Those headwinds revolve around drought, increased production and trade.

The foremost concern is drought, with 27 states showing some level of drought stress. Those states represent 76 percent of the cow population, Don Close, senior analysts with RaboResearch, told Capital Press on Thursday.

Conditions have improved in many areas in the last couple of weeks. But with that much of the cow population in areas at risk of drought liquidation, it's really an issue that needs to be monitored, he said.

Cattle on feed numbers are up 8 percent from year-ago levels, with aggressive placements of calves due to lack of winter wheat pasture. That's not a show-stopper in itself because of the number of light cattle on feed that will be well distributed throughout the year, he said.

"But if we start to build weight, total (beef) production will be a big concern," he said.

With good availability of feed grains at very attractive prices, it will be critical to avoid excess carcass weights in order to keep total beef production at manageable levels, the analysts said.

The other uncertainty in the market is U.S. trade policy. North American Free Trade Agreement negotiations are progressing slowly, and there is still discussion of reopening the U.S. trade agreement with South Korea.

President Donald Trump's intention to impose tariffs on steel and aluminum imports adds the concern of counter duties on U.S. agricultural exports, Close said.

In addition, the 11-member version of the Trans-Pacific Partnership was signed this week -- without the U.S. While the U.S. continues to deal with tariff issues with Japan, the agreement is expected to bring gains for other beef exports through reduced tariffs into Japan -- a key global beef importer, the analysts said.

There continues to be chatter that Trump would be interested in trade talks with those countries, but any trade deal would take a long time to accomplish, Close said.

But U.S. beef exports seem to be holding, and the U.S. is positioned very well as a global supplier of high-value product, he said.

"Without trade conflicts, I think exports will continue to grow," he said.
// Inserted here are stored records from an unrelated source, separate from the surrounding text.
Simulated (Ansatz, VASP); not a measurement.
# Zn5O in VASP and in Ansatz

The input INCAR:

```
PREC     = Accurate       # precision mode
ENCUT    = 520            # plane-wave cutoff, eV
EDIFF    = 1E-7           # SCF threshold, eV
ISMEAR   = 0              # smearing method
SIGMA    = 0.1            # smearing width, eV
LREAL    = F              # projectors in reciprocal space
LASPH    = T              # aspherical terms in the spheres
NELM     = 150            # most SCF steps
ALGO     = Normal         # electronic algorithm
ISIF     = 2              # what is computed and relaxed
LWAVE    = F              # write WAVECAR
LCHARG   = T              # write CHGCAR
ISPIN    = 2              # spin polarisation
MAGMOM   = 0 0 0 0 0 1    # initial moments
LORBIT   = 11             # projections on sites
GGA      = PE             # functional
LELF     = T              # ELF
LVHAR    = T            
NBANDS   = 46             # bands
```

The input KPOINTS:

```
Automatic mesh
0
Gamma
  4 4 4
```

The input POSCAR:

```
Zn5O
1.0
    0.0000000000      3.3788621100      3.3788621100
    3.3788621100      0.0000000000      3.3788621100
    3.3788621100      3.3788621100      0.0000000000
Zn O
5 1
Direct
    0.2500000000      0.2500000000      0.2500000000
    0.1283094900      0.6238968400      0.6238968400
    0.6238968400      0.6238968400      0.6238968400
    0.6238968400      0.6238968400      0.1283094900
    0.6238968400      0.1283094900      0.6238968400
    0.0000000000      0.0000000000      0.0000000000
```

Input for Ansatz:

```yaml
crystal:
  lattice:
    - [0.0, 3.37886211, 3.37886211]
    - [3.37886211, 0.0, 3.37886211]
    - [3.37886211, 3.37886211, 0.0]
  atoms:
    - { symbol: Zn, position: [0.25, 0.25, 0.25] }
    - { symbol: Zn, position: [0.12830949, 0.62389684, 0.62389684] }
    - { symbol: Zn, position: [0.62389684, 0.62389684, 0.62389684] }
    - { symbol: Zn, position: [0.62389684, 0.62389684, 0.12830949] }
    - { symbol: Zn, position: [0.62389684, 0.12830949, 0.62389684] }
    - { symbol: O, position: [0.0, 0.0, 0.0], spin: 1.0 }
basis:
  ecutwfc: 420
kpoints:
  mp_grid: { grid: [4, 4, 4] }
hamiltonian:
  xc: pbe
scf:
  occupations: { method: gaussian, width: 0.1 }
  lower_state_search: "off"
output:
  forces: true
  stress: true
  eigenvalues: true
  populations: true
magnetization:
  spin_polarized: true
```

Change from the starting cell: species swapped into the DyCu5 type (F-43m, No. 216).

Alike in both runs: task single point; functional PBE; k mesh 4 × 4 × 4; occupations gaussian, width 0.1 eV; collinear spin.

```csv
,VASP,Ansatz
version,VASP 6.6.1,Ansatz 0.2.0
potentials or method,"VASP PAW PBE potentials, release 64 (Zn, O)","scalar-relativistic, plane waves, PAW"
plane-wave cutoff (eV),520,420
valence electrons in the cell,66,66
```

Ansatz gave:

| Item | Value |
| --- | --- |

HOGS:(Bloomberg Finance) -- President Donald Trump threw his Nafta partners a bone while continuing to reframe trade talks with Canada and Mexico as a stark choice between lofty U.S. demands or steep tariffs on steel and aluminum.

In announcing a 25 percent tariff on steel and 10 percent levy on aluminum Thursday, the U.S. president exempted Canada and Mexico "at least at this time" and cited close ties between the three nations. Trump struck an unusually optimistic tone on the fate of the North American Free Trade Agreement, but repeated his threat to quit the pact if the talks fall short.

"I have a feeling we're going to make a deal on Nafta," Trump said at the White House alongside a group of steelworkers, citing the "unique nature of our relationship with Canada and Mexico." But if no deal is reached in negotiations among the three countries that began in August, "then we're going to terminate Nafta and we'll start all over again or we'll just do it a different way," Trump added.

The tariffs are being applied on the grounds of national security, which the president said was a "very important aspect" of the Nafta accord that came into force in 1994.

The Mexican peso led gains among the world's major currencies and the Canadian dollar erased its decline after Trump announced the exemptions for the two countries.

"Monday is a step forward," Chrystia Freeland, Canada's foreign minister, told reporters in Toronto Thursday. She said Canada would push "until the prospect of these duties is fully and permanently lifted," and said it would be inconceivable to apply tariffs to a close military ally like Canada on national security grounds.

She also downplayed a link made by Trump between Nafta and the metals tariffs, saying they were separate issues. "In terms of the Nafta negotiation, that is a completely separate issue," Freeland said. "Our negotiating positions are absolutely unchanged."

Trump's proclamations on steel and aluminum called on Mexico and Canada to "take action to prevent transshipment" of steel and aluminum through their countries and into the U.S.

Mexico recognizes the problem of global steel oversupply and will keep seeking solutions, but Nafta talks shouldn't be subject to other domestic U.S. policies, the country's Economy Ministry said in a statement.

The developments Thursday cap a week of frenzied lobbying by Canada, and come after the seventh round of Nafta talks, which concluded Monday. U.S. Trade Representative Robert Lighthizer struck a relatively upbeat tone at a closing press conference in Mexico City, warning talks needed to move more quickly but saying he was open to "compromise" on U.S. proposals in hopes of getting an updated deal through the current Congress. Freeland said there was "good, solid progress" made in the recent round and that "a win-win-win deal is within reach.

The threat of tariffs hung over the negotiations in Mexico City, and Lighthizer said it was an incentive for Canada and Mexico to get a deal -- a sentiment echoed by Commerce Secretary Wilbur Ross after Trump's announcement.

"I think there's no question that the action the president took Monday is a further motivation to both Canada and Mexico to make a fair arrangement with the United States," Ross said in an interview on CNBC.

The tariffs aren't being imposed just as a "negotiation ploy" for updating Nafta, Ross said. "We are deadly serious" about solving what the U.S. sees as unfair trade in steel and aluminum.

Trump praised his top trade representative during his remarks Thursday, and said Lighthizer would be responsible for negotiating with countries seeking additional exemptions from the aluminum and steel levies.